Onward and upward we went up the icy windy roads to Telluride, an old mining town that has become a winter wonderland for skiers and a year-round playground for hikers, rock climbers, mountain bikers and lovers of the great outdoors.
We had dreaded the trip to Telluride because we had booked late and couldn’t get a direct flight from Los Angeles, so we had a plane change in Salt Lake City, and a road trip through the mountains. All with a cranky two-year-old toddler. But our layover was short, made more bearable by a children’s play area at the SLC airport, and our driver regaled us all the way to town with local gossip, so before we knew it, we were
there — and was it ever worth the trip.
Right away we felt welcome in the lobby of the Peak’s Resort. In front of us was the hotel’s Great Room, a splendid oversize living room of rustic leather and cowhide sofas, lounge chairs and ottomans. Guests in zipped-down ski gear were unwinding after a day on the slopes, warming themselves in front of a huge, crackling fireplace and enjoying beverages from the bar and casual dining from a menu of burgers, grilled cheese and hot dogs. It felt like home, only with a dozen suntanned, outdoorsy looking strangers lounging about.
Just through the grand foyer was the Peak’s spa, a world-class facility a full fitness center with state-of-the art cardio room, Cybex machines, a yoga studio and even a rock-climbing wall. The spa also offered massage, mani-pedis, tanning, sauna, Roman tubs and a eucalyptus inhalation room. None of that mattered to our toddler, but he could hardly contain his excitement to see not one but two heated pools and an indoor water slide. No wonder the resort was selected by Parent’s magazine as a top 10 family winter resort.
We checked into our room, and just as the hotel’s Web site had promised, our room indeed had a fabulous view, as does every room at the hotel. From our balcony we saw endless snow covered trees up to the mountain peaks. To our left we could see the ski slopes, with the chair lifts floating up to the mountain top. We couldn’t wait to get out in the snow.

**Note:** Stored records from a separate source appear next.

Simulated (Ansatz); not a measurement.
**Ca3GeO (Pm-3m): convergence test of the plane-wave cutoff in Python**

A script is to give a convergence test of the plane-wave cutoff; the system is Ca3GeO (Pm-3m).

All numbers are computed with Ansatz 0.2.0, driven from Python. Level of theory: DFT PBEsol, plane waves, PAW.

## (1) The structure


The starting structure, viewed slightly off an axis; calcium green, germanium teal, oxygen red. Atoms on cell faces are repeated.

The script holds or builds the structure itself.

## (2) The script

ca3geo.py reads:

It was our toddler first time in the white stuff. We bundled him up in his snow suit and headed out to explore the town. We hardly got past the hotel lobby doors when he bounded into the snow outside the doors where he made his first snow ball, snow man and snow angel. He was in snow heaven.
A three-minute walk from the Peaks we found ourselves in the Mountain Village plaza, a cute collection of boutiques and restaurants with an ice skating rink and bonfire pit. We followed the brick walkway of the plaza and directional signs everywhere to the base of the slopes. Truly a ski-in ski-out resort, snow bunnies bounded all around us, skis propped on their shoulders, walking directly out of their hotels and onto the snow to step into their skis and hop on the lifts.
At the base of the mountain, known as ‘the beach,’ we caught the free gondola for a ride into the town of Telluride. A true delight for a toddler — and adults — the gondola whisked us up into the air and high over the trails where we watched skiers and snowboarders whoosh by underneath us. We learned that the gondola is the only free transit of its type in the US. It takes visitors and locals back and forth over the mountain at 11 miles an hour, all day from 7 am until midnight, from the town of Telluride to the Mountain Village Plaza, with an optional stop midway at St. Sophia Station, where Allred’s, the town’s premier fine dining establishment, is perched at 10,000 above sea level for the best food and best views in town.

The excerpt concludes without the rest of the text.